Montana's Jon Tester ranks dead last in seniority in the U.S. Senate. In fact, he wears No. 100 on his jersey when he pitches for his office softball team. So agenda-setting for the Democrat caucus does not fall naturally into his portfolio.
But Tester was elected to the Senate by fewer than 3,500 votes in one of the reddest of the Red States, and largely on the issue of Iraq. And on this issue, which demands increasingly more precise political calibrations, Tester may be among the more reliable gauges of the options available to Democrats.
In a speech Tuesday, Tester offered what seems an entirely new formulation on the war in Iraq that may prove particularly attractive to Democrats looking for a way to get around the president's stubbornness and veto pen to end the war in Iraq.

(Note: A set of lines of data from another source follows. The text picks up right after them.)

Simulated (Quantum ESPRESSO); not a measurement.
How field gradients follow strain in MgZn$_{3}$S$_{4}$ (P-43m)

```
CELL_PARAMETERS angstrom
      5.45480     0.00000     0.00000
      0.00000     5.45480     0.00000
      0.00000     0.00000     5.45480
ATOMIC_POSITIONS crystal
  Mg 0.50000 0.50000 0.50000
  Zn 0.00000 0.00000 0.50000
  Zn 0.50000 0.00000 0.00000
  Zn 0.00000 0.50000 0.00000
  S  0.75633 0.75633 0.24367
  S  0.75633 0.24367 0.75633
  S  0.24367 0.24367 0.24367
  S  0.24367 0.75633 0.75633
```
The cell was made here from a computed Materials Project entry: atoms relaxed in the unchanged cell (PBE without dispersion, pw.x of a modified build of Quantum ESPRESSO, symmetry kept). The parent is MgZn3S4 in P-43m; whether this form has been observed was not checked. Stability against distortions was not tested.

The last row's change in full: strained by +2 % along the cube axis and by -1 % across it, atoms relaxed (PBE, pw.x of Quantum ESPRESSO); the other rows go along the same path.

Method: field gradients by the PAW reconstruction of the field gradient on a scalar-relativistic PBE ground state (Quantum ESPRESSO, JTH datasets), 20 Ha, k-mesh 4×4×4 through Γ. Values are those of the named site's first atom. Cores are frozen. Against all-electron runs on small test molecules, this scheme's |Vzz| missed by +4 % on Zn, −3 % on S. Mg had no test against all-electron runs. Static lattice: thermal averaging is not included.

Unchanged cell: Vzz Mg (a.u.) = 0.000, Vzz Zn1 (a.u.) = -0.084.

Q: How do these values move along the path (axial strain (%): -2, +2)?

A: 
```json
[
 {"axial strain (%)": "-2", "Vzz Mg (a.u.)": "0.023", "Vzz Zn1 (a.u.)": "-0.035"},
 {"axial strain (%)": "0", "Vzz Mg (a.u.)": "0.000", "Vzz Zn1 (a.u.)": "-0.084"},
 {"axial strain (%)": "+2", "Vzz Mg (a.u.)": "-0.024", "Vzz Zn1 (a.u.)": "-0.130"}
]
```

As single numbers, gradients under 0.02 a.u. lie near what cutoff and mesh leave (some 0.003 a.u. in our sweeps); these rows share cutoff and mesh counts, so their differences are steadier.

He begins with the idea that the war in Iraq is won, not lost, and that we should pat ourselves firmly on the back and get the hell out. Clearly, with casualties rising and the situation increasingly hopeless, it requires a high quality conceit declare victory in Iraq. But if the aim is to get out, a little rationalizing may be a small price to pay. In Tester's frame, to the extent that there were declared goals for the Operation Iraqi Freedom, they've been met.
Ticking off the three main reasons he believes we went to Iraq -- to search for weapons of mass destruction, to get rid of Saddam Hussein and to give the Iraqis a chances at free and fair elections -- the freshman from Big Sky country sees blue skies and rates the operation a success.
"Our work in Iraq is done... It's time for American troops to stop refereeing a centuries-old civil war and come home after a job well done," he said. It's not hard to see how that rosy view of things can be seductive to Democrats looking for a way to end the war while at the same time not appearing chicken or defeatist.